Last updated: 23.10.12

Digital learning 'accelerating' at University of Virginia

Online learning at the University of Virginia (UVa) is advancing after thousands of students have signed up to its non-credit virtual courses.

The institution has begun rolling out massive open online courses (MOOCs), following in the footsteps of many other US higher education facilities, the Daily Progress reports.

According to Siva Vaidhyanathan, chair of UVa's department for media studies, the purpose of introducing MOOCs at the institution is to perform a public service that also enhances UVa's global reputation.

He was quoted as saying the university has provided "online and hybrid courses and degree programs for years. There is nothing new or lucrative about that. Some of them are very cool, especially in the Curry School of Education."

A report released by the Faculty Senate in July stated the UVa has offered at least 11 digital degree-granting programmes, which use both traditional classroom methods alongside online instruction and in-class discussion.

Some of the courses run by the university have proven to be hugely popular among students and other distance learners.

UVa computer science professor David Evans, who is one of the school's pioneers in digital learning, has successfully delivered a free online course to more than 94,000 students on how to build a search engine.

Furthermore, UVa physics professor Louis Bloomfield noted his MOOC entitled How Things Work - acting as an introduction to the physics of everyday objects - had attracted over 22,000 students.

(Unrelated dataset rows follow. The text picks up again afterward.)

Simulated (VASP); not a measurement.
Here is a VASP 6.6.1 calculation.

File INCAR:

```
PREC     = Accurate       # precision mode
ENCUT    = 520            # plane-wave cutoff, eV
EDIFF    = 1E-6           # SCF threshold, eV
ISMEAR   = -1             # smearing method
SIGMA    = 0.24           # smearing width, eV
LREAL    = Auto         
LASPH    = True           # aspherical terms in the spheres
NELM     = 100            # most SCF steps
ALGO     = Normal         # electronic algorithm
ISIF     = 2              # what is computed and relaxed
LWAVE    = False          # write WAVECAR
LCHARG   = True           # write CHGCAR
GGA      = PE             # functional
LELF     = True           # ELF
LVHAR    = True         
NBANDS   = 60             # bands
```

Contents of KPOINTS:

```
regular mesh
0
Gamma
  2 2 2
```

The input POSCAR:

Mr Bloom said he hopes "the whole MOOC idea works out well, but we'll have to be vigilant about maintaining the quality and integrity of these classes".

Stewart Gamage, director of the Morven Project at UVa, believes high-quality virtual teaching could fulfil Thomas Jefferson's vision of educating citizens to preserve democracy.

He added the UVa can offer more programmes to serve the public good, providing skills in how to build a civil society "where citizens are actually free".